Analyzing log files for duration/pages visited is probably easier than the equivalent for web server logs, and there are very many services that will analyze those for you.

5 comments

Yeah, I'm not getting the "This is a very difficult problem to solve" take on this.

The books currently track by location point and you could log on blocks (e.g. every 100 location points progressed).

Amazon's books are already DRM'd to hell, meaning the kindle has to use the unlimited books through the marketplace. Then it's just a matter of reporting user stats, which can be covered in the Unlimited TOS.

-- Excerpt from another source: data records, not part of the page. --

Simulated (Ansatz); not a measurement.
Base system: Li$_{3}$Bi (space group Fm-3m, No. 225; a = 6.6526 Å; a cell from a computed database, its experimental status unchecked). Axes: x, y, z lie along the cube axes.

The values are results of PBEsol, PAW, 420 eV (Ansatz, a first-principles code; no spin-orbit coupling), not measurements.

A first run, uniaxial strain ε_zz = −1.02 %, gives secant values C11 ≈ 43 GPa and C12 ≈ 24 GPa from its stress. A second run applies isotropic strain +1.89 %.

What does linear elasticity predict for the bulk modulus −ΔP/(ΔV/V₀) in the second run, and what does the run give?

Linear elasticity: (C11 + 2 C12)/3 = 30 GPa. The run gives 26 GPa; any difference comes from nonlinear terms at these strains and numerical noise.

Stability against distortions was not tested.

You're still trusting the client. Any system that trusts the client is flawed. Time to read per page varies, and if you read the original article it says the scammers are mitigating chances of alerts by clicking through a book over a three day period. You're going to find people who click through at very cost efficient means somewhere in the world when you're making $60,000 a month from this scam.
You would still need to force the users through each page.

Fast-reading bad actor accounts can be flagged as abusers through pattern recognition. Since a subscription is necessary, creating numerous accounts to game the system becomes expensive fast.

This is kind of rough for technical or reference-ish books. Perfectly OK for fiction... well, except for anthologies and collections (HAL 9000 says I'm sorry Dave, I can't let you skip past the other Arthur C Clarke stories in this anthology, you'll have to read all the stories in order, at an acceptably slow speed)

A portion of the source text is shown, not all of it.